The recommendations that Phoenix’s city council should consider implementing in order to solve the pollution problem are, to encourage the city dwellers to utilize alternative transportation methods as opposed to vehicles, promote the use of fuel-efficient cars, establish green spaces or urban forestry, and improve roads. The costs to be incurred in implementation of these recommendations are US$4.4, 3.3, 4.2, and 4.7 million for the aforementioned recommendations respectively. This will total to US$ 16.6 million. The selection criteria applied in selection of the aforementioned recommendations is popularity of the recommendation in terms of the mass acceptance, its ability to reduce pollution, and the economic implication of the recommendation (cost incurred to implement the recommendation). The total cost of implementing the recommendations is within the budget constraint of US$ 18 million, thus making it economically feasible.
Studies indicate that motor vehicles are one of the largest sources of pollution in the urban areas due to their emission of carbon dioxide (Reducing Pollution in General, 2011). The recommendation to encourage members of the public to use alternative means of transportation can result into less driving. By driving less, and utilizing others modes of transport such as walking and bicycles, the amount of carbon emission in the air can be drastically reduced, hence increasing the quality of air in the city. Similarly, by promoting use of fuel-efficient vehicles, the amount of carbon emission from every vehicle can be reduced by 50 percent, hence reducing the total carbon emission by 50 percent (Reducing Pollution in General, 2011). This is a feasible recommendation, because owners of motor vehicles can easily sell their SUVs vehicles and purchase vehicles, which consume less fuel, thus causing the less pollution.
Urban forestry and green spaces are also good methods of reducing pollution in the urban areas. An urban forest is a collection of trees, which grow within a city or a town. Green spaces are collection of open spaces left within a city, where no structures are erected. Urban trees reduce pollution by absorbing carbon dioxide in the air, thus reducing the air pollution, preventing storm-water runoff, and providing shade over buildings thus contributing in reduction of energy costs (McPherson & Simpson, 1999). Similarly, green spaces reduce pollution in urban areas by allowing free flow of air in the city, thus allowing removal of emissions and particulates from the city, which results into improvement of the air quality (McPherson & Simpson, 1999). Poor urban roads contribute to the traffic congestion. By improving urban roads, traffic congestion in the urban areas is likely to be reduced. Less urban traffic means less air pollution and reduction of energy costs (Reducing Pollution in General, 2011).

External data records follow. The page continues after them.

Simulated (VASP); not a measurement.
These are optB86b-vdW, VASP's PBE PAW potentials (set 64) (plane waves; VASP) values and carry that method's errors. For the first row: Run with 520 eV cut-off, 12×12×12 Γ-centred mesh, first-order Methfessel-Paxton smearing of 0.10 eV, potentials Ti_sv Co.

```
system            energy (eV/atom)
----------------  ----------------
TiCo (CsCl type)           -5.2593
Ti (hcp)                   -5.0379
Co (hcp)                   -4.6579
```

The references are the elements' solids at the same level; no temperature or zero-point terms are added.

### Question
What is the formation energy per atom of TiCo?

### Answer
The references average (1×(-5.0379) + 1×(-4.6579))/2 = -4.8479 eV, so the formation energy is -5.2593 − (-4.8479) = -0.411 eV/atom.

However, some trade-offs exist in implementation of some of the given recommendations. For instance, implementing the use of fuel-efficient vehicles is a good method of reducing air pollution, but it is likely to be met by a lot of opposition from business operators in the energy sector. In addition, the use of alternative transport modes is likely to be viable during summer seasons, with people preferring the use of motor vehicles for transport during winter and spring seasons.
“Decision-making about environmental issues necessitates the maintenance of a fine balance between the effectiveness of measures and the public reaction towards them.” This statement means that every decision concerning environmental issues should address the concerns of all stakeholders, as well as meet as many current environmental objectives as possible. Otherwise, an environmental decision may fail to meet its objective if the opinions of the concerned stakeholders are not addressed. In addition, despite the adequate support from the stakeholders, an environmental decision may fail to achieve the current environmental objectives if it is not feasible.